According to Free Beacon in an article titled “China Confirms Third Test of Hypersonic Missile” [1]:

China on Wednesday confirmed that it carried out a third flight test of a new hypersonic strike vehicle that U.S. officials say is part of efforts by Chinese nuclear forces to penetrate U.S. strategic missile defenses.

A Chinese Defense Ministry spokesman told state-run news media the Dec. 2 test was routine.

“Scientific experiments carried out by China within its borders are normal ones conducted according to its schedule, and they are not directed against any specific country or target,” the Defense Ministry stated through a spokesman. The comments were reported in the official China Daily newspaper.

The official confirmation is unusual because China’s military development programs, and specifically its nuclear arms, are shrouded in secrecy.

The Ministry comment was made in response to the Free Beacon’s disclosure Dec. 4 that China had conducted a third flight test of the maneuvering high-speed hypersonic glide vehicle called the Wu-14. The test was carried out in western China.

Defense officials said the test was the third by China of the new ultra-high speed vehicle. Two earlier tests were monitored by U.S. intelligence agencies on Jan. 9 and Aug. 7.

The third test of the advanced weapon in a single year is an indication of the high priority China has placed on building the weapon, military analysts said.

John Tkacik, a former State Department China affairs specialist, said the Wu-14 development is one reason the Pentagon increasingly has expressed anxieties over Chinese weapons development in public.

“Clearly, hypersonic reentry vehicles are intended eventually to deliver nuclear weapons to a target,” Tkacik said. “And clearly, China is modernizing its nuclear weapon systems far more extensively than Washington policymakers have been willing to believe.”

Tkacik noted that the Wu-14 program comes “at a time when America’s nuclear weapons infrastructure, from Air Force delivery systems launch units down through the industrial base, is attriting its expertise, its scientists, its manufacturing capacity, its military morale.” By contrast, “China has upped the ante and is betting all in,” he said.

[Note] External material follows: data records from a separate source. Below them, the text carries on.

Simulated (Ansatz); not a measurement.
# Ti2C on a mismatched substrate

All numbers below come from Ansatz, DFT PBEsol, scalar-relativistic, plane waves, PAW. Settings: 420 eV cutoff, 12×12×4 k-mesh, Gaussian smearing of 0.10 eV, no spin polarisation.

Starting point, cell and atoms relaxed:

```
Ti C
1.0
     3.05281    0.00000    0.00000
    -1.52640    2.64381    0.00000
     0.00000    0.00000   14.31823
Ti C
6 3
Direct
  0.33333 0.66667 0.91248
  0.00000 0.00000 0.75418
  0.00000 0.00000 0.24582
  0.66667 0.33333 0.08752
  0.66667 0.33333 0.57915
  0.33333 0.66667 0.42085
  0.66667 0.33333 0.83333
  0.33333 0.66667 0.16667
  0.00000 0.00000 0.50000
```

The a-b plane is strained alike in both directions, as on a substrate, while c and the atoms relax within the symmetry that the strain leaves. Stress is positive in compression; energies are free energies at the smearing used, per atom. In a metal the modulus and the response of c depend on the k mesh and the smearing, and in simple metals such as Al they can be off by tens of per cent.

Mark Stokes, a retired Air Force officer and former Pentagon China specialist, the latest test indicated “the People’s Liberation Army—presumably the Second Artillery Force—and the space and missile industry have been carrying out engineering design work on a boosted hypersonic glide vehicle for quite some time.”

“Certification of the design requires prototype testing of the post boost vehicle,” he said.

Tkacik said hypersonic strike vehicles are designed to reduce warning time of an attack to zero so that “the target never knows what hit it, nor does an anti-ballistic missile system have the time to plot a track before it’s hit.”

“Unlike the U.S. which can’t build a nuclear warhead any more, China’s drive for a hypersonic capacity centers on nuclear weapons delivery,” Tkacik said. “But this is a reality that no one in Washington can quite allow himself to believe.”

The Wu-14 is launched atop a ballistic missile, travels to near-space, and then re-enters the atmosphere and glided to its target. It travels at speeds of up to Mach 10, or 10 times the speed of sound, around 7,680 miles per hour.

Operating a weapon at such speeds is difficult because of the stress on materials and the difficulty of controlling the vehicle.

U.S. officials have said the Wu-14 is being developed primarily to carry a nuclear warhead, but could also be used as part of China’s conventional strike capabilities, such as attacking aircraft carriers at sea.

The annual report of the congressional U.S.-China Economic and Security Review Commission, made public Nov. 20, described Chinese hypersonic weapons as “a core component of its next-generation precision strike capability.”

“Hypersonic glide vehicles could render existing U.S. missile defense systems less effective and potentially obsolete,” the report said.

A deployed Wu-14 strike vehicle will give China’s military the capability of conducting attacks any place on earth within minutes to hours, the commission report said.